Learn English Through Football Podcast: The Pecking Order
On today’s show I’ll be talking about some phrases connected with players who are not ‘starters’. These players are not in the first 11, but they are trying hard to get into the starting 11.
Here is an example from the Irish Mirror talking about the England team: ‘Rooney reckons the teenager (Mason Greenwood) is more of a natural goalscorer than Rashford and deserves to be second in the pecking order.’ Here Wayne Rooney, ex Manchester United and England striker is saying that Greenwood should be considered as the next choice striker, after Kane.
Stinger: You are listening to languagecaster.com (in Welsh)
OK, next we have two phrases to describe a player who has moved up the pecking order. The phrases are ‘push for a place‘ and ‘knock on the door‘.
Push for a place
The first phrase, push for a place, means a player is trying really hard in training to get a start int he first team. They are playing very well, which puts pressure on the manager. the manager has to decide whether to reward the effort of the player pushing for a place, and choose them for the team.
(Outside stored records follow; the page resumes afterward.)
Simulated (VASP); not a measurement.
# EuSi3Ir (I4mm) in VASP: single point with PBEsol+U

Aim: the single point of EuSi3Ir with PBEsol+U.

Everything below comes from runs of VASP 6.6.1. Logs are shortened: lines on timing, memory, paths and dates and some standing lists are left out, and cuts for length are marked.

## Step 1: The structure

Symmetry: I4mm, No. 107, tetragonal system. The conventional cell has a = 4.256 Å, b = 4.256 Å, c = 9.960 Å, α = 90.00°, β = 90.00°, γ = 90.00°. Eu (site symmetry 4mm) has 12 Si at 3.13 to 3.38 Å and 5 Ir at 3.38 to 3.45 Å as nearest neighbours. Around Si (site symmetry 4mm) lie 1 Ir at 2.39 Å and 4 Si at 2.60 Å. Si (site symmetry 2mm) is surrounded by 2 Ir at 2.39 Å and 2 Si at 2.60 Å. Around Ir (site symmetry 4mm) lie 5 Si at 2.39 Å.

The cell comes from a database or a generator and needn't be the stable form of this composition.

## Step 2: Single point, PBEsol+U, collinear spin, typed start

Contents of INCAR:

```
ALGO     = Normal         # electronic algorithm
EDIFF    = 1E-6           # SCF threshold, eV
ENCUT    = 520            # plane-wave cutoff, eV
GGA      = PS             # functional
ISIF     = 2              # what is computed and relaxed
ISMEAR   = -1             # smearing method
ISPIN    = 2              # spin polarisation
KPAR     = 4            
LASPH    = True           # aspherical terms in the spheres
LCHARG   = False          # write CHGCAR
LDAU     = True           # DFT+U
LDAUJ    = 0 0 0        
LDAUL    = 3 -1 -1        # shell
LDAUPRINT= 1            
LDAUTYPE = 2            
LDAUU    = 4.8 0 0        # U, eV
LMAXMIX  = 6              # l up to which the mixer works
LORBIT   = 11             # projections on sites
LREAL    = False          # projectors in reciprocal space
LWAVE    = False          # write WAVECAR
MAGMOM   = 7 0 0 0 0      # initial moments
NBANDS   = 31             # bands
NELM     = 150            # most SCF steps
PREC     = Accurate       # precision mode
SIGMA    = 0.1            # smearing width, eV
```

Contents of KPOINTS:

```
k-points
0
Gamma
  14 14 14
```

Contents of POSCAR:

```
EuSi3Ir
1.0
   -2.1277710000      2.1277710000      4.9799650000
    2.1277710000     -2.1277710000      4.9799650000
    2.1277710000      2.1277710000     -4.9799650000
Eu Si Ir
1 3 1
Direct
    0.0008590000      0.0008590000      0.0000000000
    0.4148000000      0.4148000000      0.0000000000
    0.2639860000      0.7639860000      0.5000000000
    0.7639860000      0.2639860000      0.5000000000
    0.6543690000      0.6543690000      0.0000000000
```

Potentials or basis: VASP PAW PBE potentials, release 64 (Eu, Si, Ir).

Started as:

Here’s a BBC headline with an example from 2018 about the 18-year Ben Woodburn, then at Liverpool: ‘Wales boss Ryan Giggs is expecting Liverpool’s Ben Woodburn to be pushing for a first-team place next season.’
Knock on the door
The next phrase is knock on the door, which means a player is doing well in training, has maybe caught the manager’s eye, and should be considered for the first team. In this phrase, the ‘door‘ means the manager’s door, so the image is of a player knocking on the manager’s door to say they are ready for the first team.
Here is an example from the Liverpool Echo : “Jurgen Klopp has highlighted four Liverpool youngsters who are knocking on the door of the first team.” This line means that some youth players are close to the first team; they are close to opening the door to a starting place in the first team.
Another meaning of knock on the door is used in a game to describe a team putting pressure on their opponent and close to scoring – the ‘door’ on this case is the opponent’s defence.
Stinger: You are listening to languagecaster.com (Vasco da Gama fan)
So, there we have three phrases talking about players close to the first team: pecking order, push for a place and knock on the door.
Join Damian and me next year for more on the language of football. Have a happy, healthy and peaceful new year! Ta-ra!